It seems like before the ink is dry on your divorce decree everyone starts asking you if you think you will get married again.

What? I’m not really thinking much beyond what I’m going to fix for dinner and how to get time off work to have the car fixed. Now you want me to think about getting married again?

It’s almost painful to say that, married again. Each of us thought that first time was forever, there wouldn’t be any “again,” yet here we are, wondering what to do next.

We all want to be loved, we need to be loved. From the tiniest baby to the oldest person in the world, we all want to be close to someone else. The only thing is, now the rules and expectations have changed. This is uncharted territory and we are navigating it alone.

It’s lonely being a single mother, not having anyone who’s gone through puberty to talk to, so some of us jump right back into the dating pool.

We are still looking for what we thought we found in our ex husband, only now, we have an entirely different life to juggle.

Remember dating, when the two of you could talk on the phone for hours, stay up late, walking and talking and holding hands. It didn’t matter that you were tired at work the next day, you were in love. Sigh………

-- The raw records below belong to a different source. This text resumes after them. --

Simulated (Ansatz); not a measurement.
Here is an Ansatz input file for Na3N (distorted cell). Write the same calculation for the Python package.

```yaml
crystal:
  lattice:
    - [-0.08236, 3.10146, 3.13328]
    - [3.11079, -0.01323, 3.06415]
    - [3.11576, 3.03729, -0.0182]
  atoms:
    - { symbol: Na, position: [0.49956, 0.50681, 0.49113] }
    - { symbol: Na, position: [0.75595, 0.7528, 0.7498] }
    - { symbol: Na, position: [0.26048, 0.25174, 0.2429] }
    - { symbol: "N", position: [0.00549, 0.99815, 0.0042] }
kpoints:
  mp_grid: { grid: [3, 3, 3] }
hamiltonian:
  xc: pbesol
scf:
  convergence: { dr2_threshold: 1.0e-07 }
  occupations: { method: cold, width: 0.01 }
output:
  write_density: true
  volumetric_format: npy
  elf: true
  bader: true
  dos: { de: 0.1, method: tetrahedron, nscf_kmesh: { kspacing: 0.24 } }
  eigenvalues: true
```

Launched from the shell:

Now, fifteen minutes on the phone is a long conversation, especially when someone is tugging on you wanting dinner, a shirt ironed, a ride to a friends house or help with homework. By necessity, conversations are short.

Long talks into the night? I don’t think so, first of all, it might wake up the kids, second, I’m trying to fold laundry and third, I can’t be exhausted tomorrow, single moms rarely get naps.

It feels harder to get to know someone just because of all the juggling. Add that to the fact that now you are not only looking for someone for you, you are looking for someone who will be a positive influence on your children.

The rules have changed, the expectations have changed and your needs have changed. The most important thing is to give yourself time, lots and lots of time.